In 2023 country singer Eric Church and Ari Sussman unveiled Whiskey Jypsi Legacy Batch 001. Two autumns later, in 2025, they released Legacy Batch 003, titled “The Declaration.” Shelves today brim with excellent blends of sourced whiskey, yet few bottles carry a tale that truly outlives the pour. Sussman sets aside the usual crown of master blender and simply calls himself a whiskey maker, insisting the liquid and the legend must stand equal. Every creation he shapes begins with a purpose that reaches far beyond the glass.
The third Legacy release landed the same year the nation marked the 250th anniversary of the Continental Army on June 14, 2025, and it is built as a deliberate tribute to the fire of rebellion. George Washington rightfully commands center stage in every telling of independence, but home-grown grain spirits — distilled from American soil by American hands — served as a quieter, everyday banner of defiance. The familiar refrain that bourbon is “America’s native spirit” rings loud, and Congress did indeed declare it a distinctive product of the United States in 1964, yet bourbon never held the first place in colonial affection. For most of the seventeenth and eighteenth centuries rum reigned unchallenged as the spirit of empire and the colonists’ earliest passion in strong drink.
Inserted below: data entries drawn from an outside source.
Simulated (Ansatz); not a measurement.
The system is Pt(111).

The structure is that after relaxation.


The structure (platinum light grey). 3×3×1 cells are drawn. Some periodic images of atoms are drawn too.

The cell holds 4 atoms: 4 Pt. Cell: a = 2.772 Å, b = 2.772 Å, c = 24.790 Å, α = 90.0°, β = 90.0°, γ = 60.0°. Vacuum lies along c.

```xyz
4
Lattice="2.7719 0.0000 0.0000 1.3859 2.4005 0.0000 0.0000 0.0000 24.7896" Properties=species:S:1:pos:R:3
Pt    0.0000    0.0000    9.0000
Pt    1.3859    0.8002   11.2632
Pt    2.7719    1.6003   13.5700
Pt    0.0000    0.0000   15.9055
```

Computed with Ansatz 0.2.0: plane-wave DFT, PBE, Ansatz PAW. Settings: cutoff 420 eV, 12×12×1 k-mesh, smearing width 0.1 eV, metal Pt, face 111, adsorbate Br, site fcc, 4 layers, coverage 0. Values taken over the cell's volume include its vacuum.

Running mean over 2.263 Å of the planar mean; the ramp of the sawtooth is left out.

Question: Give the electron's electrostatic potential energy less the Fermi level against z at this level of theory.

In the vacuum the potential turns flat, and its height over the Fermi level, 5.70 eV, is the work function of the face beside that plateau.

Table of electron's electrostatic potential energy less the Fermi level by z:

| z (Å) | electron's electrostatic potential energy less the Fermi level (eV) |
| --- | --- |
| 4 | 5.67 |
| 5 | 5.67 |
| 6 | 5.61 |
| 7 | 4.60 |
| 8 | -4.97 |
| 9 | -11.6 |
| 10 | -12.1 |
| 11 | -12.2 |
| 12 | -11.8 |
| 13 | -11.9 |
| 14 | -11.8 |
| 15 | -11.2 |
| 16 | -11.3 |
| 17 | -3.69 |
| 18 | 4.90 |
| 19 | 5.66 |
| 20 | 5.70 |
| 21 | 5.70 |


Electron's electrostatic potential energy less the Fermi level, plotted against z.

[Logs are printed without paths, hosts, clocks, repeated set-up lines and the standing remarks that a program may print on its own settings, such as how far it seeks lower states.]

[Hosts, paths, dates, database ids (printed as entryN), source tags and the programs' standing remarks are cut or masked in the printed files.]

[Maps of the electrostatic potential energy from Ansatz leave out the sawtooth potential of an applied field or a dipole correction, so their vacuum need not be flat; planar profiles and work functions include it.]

Before the Revolution, colonists bowed to the king and lifted their cups to rum. From the late 1600s through the opening decades of the republic, with its crest in the mid-1700s, rum was everywhere. New England alone counted more than sixty stills by the 1760s, churning out millions of gallons a year from cheap Caribbean molasses. The spirit fueled the grim Triangle Trade, crossed every table from dockside tavern to planter’s parlor, and because local water often carried sickness, a mug of rum punch was judged safer than the well itself. Ministers took part of their pay in rum, courts settled fines in rum, and rum sometimes served as coin when silver was scarce. Flips, toddies, and punches flowed at elections, militia drills, weddings, and funerals. Soldiers and sailors received a daily gill as standard issue.
Britain first encouraged the trade, then grew uneasy. The Molasses Act of 1733 slapped a crushing duty on non-British molasses — high enough to kill the industry if enforced. Colonists answered with open smuggling and generous bribes; the law became a standing joke. When Parliament tried again in 1764 with the Sugar Act — lower duty but serious collection — fury swept the ports. Patriots boycotted rum made from British-island molasses; taverns advertised “Liberty rum” distilled from smuggled French stock. Loyalists, often wealthier and tied to official trade, kept ordering legal imports as a quiet show of allegiance. In the years just before and during the war, rum drinking waned while grain distillation surged. Stills in Pennsylvania, Maryland, and Virginia suddenly found eager buyers for spirits that owed nothing to London or the Caribbean. Rum, once the drink of empire, became the drink of the enemy; whiskey, rough-hewn and local, became the drink of rebellion.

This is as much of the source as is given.